Why GC
An essay concerning why garbage collection is essential to the Tunes project:Garbage collection is just needed in a dynamical system (like for instance a distributed multi-user multi-tasking interactive development system). You can't escape it because there's no way to manually or statically determining when an arbitrary word will no longer be used. Surely on a non-interactive, non-development single-threaded embedded system, GC can be done manually and statically. This is just not the general case, that TUNES claims to handle. The Tunes compiler should be able to strip down GC when producing standalone code that does not need it; but the "main" reflexive development system just has to implement it.
See the GC FAQ or the GC introduction text from Smalltalk/X for more insight.
It's important to realize that GC exists independently from the way it is implemented:
- All GC techniques exist independently from their being done manually or automatically, with or without compiler help, in a language that can express the higher-order nature of GC constructs or that force one to manually transcribe it in an error-prone way, etc.
- Particularly, all the manual memory management techniques traditionally used in the particularly inexpressive assembly, C, and C++ languages are some kind of GC techniques, though considerably much slower, less efficient, and more error-prone, both for development time and execution time, than the automatic techniques that expressive languages allow compilers to generate.
Qualities of a GC:
- The most important quality for a GC is that it be Safe, that is, it won't free memory from objects still in use.
- Next, a GC is all the more Lively than it can safely survive arbitrary kind of allocation pattern with higher amounts of live memory (from needed objects) being used for a longer period.

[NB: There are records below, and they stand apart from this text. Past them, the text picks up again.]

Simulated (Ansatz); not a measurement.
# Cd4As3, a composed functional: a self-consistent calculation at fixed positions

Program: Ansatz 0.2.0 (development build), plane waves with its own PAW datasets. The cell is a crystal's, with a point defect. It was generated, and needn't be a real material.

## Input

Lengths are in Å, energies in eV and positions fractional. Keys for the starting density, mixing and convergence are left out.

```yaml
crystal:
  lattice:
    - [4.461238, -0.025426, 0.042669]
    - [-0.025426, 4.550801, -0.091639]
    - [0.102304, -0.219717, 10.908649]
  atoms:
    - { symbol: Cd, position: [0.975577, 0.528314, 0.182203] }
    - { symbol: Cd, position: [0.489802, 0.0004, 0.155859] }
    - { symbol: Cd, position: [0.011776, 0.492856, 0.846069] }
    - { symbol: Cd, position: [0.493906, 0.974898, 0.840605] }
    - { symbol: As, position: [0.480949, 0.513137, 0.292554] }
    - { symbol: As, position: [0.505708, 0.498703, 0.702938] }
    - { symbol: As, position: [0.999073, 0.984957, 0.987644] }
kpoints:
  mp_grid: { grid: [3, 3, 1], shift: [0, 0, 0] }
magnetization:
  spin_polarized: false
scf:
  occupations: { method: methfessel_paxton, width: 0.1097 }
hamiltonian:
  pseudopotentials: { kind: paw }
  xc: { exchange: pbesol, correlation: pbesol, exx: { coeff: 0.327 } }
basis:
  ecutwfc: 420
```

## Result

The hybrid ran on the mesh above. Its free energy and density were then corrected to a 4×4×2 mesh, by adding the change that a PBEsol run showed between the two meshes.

- A sound GC that cannot guarantee the same liveliness as a one that would keep only reachable referenced objects is called "conservative".
- A GC where the allocatability of a new objects depend only on the type/sizes of the live objects and new objects, not on the history of allocations of live and dead objects, is said to be immune to the "swiss cheese" syndrom. Other GCs are said to be all the more subject to this syndrom than the history prevent new objects from being allocated. Particularly, all conservative GCs are subject to it.
- Finally, a GC is hard-real-time if it can guarantee a bound on the time spent during the allocation of a new object that is proportional to the size of the new object.
The main GC techniques:
- Freeing no memory is called the "trivial GC". It's sound, hard-real-time, but the least lively GC that does not waste memory on purpose.
- Building all memory freeing operations statically in the program, without maintaining any dynamic information about cross-references; this is called "static GC", but if you can only free what you statically know, so it is not maximally lively. It can be lively only when you can allocate everything on a tree, and cut eventually cut all dead branches.
- Automatic compiler-generated stack allocation is a limited kind of such GC, particularly efficient when not using a single-threaded model without data sharing, but not very sound or lively in the general case.
- Counting the number of references to heap-allocated objects is some kind of GC, called "reference counting". It is not lively, because it won't remove circular references (see circular or doubly linked structures, that are so essential to many efficient algorithms).
- Having back-references for all references instead of just counting them is some kind of GC technique, called "reference listing". It is a useful technique for sound GC in an asynchronous distributed environment; but if not used in conjunctions with other techniques, it has the same liveliness as reference counting on local GCs.
- Tracing live objects as those reachable from a set of "roots" is the ultimate GC technique in the general case; used in cunjunction with a moving technique (copying or compacting), only it can solve the swiss-cheese syndrom.
- Linear objects have a trivial implementation of reference-listing: if you ever reach such an object, then you just used the only reference to it, hence you don't need consult any "backpointer" to find that reference.